/usc_dae

Repository for Unsupervised Sentence Compression using Denoising Auto-Encoders

Primary LanguagePython

Experiments in Unsupervised summarization

This is a Pytorch implementation of the summarization methods described in Unsupervised Sentence Compression using Denoising Autoencoders (CoNLL 2018). It features denoising additive auto-encoders with optional NLI hidden state initialization (based on Infersent).

Model architecture

Table of Contents

Requirements

pip install -r requirements.txt

Quickstart

Step 1: Get the data and create the vocabulary

Gigaword data can be downloaded from : https://github.com/harvardnlp/sent-summary. Then, extract it (tar -xzf summary.tar.gz ). Vocabulary can then be created by running python src/datasets/preprocess.py train_data_file output_voc_file)

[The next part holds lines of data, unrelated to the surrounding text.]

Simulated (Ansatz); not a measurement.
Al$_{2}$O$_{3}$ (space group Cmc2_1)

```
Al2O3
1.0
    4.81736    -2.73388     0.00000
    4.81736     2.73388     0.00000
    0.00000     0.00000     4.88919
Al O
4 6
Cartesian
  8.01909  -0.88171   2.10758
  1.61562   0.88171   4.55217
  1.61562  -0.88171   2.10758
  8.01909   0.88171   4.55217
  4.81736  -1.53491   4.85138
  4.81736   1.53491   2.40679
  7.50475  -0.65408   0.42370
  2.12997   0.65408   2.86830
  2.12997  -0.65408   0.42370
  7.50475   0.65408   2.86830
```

Step 2: Create an environment configuration file

This is used to locate the datasets, embeddings, whether you want to use gpu, etc. on your computer. You can see an example configuration at env_configs/env_config.json. You only need to set nli variables if you use InferSent embeddings.

Step 3: Train the model

Simply run:

python sample_scripts/dae_json.py runs/default/default.json

Step 4: Run inference

python sample_scripts/simple_inference.py model_path test_data_path [output_data_path]

Step 5: Evaluate ROUGE scores

To evaluate for rouge, we use files2rouge, which itself uses pythonrouge.

Installation instructions:

pip install git+https://github.com/tagucci/pythonrouge.git
git clone https://github.com/pltrdy/files2rouge.git
cd files2rouge
python setup_rouge.py
python setup.py install

To run evaluation, simply run:

files2rouge summaries.txt references.txt